For the second time this year, he’s ridden nine bulls in a row, and for the second time in two weeks, he outscored 39 other bull riders, winning his third Built Ford Tough Series event of 2011.

After 11 events, he’s attempted more bulls than anyone else (38), has more qualified rides than anyone else (30), and his riding average of 79 percent is over 10 percent better than anyone else’s.

In fact, only twice all season has he bucked off two bulls in a row, and he’s yet to go an event without making the whistle at least once.

Not only does he have the most event wins this year, but he’s tied with Austin Meier for the most Top 5 finishes with six, and leads the way with seven Top 10 finishes. He’s also won more individual rounds (7) than any other rider this year.

“I look like machine because I work all week,” said Valdiron de Oliveira, who goes horseback riding and running every day. His confidence is at an all-time high, regardless of what bull he draws or drafts. “It doesn’t matter. I need to stay on. I need to focus all week.”

In addition to his workouts – he also lifts weights in the gym several times a week – he’s been spending more time watching his rides on TV.

Oliveira said he’s been paying close attention to what he’s been doing right, especially in the past few weeks, and studying the mistakes he’s made, so that he can continue to correct them.

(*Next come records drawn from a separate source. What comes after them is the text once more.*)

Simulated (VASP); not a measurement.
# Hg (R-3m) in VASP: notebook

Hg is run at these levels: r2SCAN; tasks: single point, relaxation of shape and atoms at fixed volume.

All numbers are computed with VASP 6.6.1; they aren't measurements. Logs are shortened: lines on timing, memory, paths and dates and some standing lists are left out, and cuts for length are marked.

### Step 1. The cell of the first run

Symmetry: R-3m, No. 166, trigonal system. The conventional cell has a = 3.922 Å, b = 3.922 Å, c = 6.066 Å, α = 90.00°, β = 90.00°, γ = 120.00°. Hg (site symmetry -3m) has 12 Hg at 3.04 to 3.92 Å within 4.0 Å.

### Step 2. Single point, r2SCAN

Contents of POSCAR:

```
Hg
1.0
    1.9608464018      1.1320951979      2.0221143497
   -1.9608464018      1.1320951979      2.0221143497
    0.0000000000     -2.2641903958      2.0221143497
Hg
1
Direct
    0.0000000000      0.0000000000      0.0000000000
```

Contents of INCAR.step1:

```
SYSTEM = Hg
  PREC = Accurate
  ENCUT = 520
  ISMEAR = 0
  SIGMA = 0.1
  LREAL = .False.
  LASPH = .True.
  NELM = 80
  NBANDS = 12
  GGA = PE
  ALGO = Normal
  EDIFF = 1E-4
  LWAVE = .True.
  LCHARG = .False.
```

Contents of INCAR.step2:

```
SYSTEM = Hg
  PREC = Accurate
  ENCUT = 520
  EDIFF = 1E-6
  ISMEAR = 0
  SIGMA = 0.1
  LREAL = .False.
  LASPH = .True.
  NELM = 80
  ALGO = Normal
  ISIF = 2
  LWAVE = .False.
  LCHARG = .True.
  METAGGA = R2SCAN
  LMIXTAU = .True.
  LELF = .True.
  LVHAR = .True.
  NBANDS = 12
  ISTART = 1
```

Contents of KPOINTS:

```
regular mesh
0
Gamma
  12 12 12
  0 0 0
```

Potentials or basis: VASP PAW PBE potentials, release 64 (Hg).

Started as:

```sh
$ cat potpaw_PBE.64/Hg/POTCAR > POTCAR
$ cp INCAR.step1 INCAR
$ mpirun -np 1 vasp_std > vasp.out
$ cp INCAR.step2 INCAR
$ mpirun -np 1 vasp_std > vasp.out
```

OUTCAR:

“When you don’t ride your bulls, you need to fix it,” he explained. “Maybe you can ride good, but you don’t ride very, very good. I’ve ridden good now for two weeks, and I’m very happy. I’ve won two weeks now, and I can do that, but I’m surprised.”

This week’s win extended his lead to a season-high 1,690.5 points over Guilherme Marchi, who is now second in the world standings after passing Meier. It was the first time this season Meier went without placing in the average. He’s now 1,757.75 points behind Oliveira.

Oliveira has been so consistent all year that he’s covered nine of his past 10, and 17 of his past 20 bulls.

“I’m focused on winning the world title,” he said.

News & Notes

Like he never left: After going 3-for-4 in his first full event in two months, reigning World Champion Renato Nunes admitted that he felt tired. Nunes missed seven events after breaking a bone in the small finger of his riding hand, but said, “I rode good. I feel good and my confidence is with me now.” He’s competed in only four of 11 events, but now has two Top 5 finishes, including a win in Sacramento, Calif., and is ranked 15th in the world standings. He’s one of only two riders in the Top 15 to have ridden in less than 10 events. Robson Palermo is the other, but he’s competed in twice as many as Nunes. “I have a chance, but I have a long way to go,” said Nunes, of possibly winning back-to-back titles.

Out: The second official cut of the 2011 season will be announced Monday afternoon, but NED CROSS, Brendon Clark, Cody Campbell and Brian Canter all left the arena Saturday night knowing they had failed to join the ranks of the Top 30 in the world standings. Several other riders, including Chance Roberts and Caleb Sanderson, have been competing as alternates, and will not technically be cut from the tour.

Aussie, Aussie, Aussie, Aussie, Aussie, Oi, Oi, Oi: Brett Hanrahan was scheduled to make his BFTS debut two weeks ago in Chicago, but his flight out of Calgary, Alberta, was canceled, and all that was available was a $3,600 business-class seat. He passed on that opportunity and wound up with a second chance to make a first impression this weekend in Fresno.

Hanrahan was one of five Australian riders in the 40-man field, but he went 0-for-2. Still, no one competing can remember there being five riders from Down Under at the same BFTS event.

The Table Mountain Casino Invitational featured Ben Jones, Pete Farley, David Kennedy, BRENDON CLARK and Hanrahan. There have been several combinations of three and four Aussies at single events, but as Clark said, “It’s been years. … I don’t know if there’s ever been five.”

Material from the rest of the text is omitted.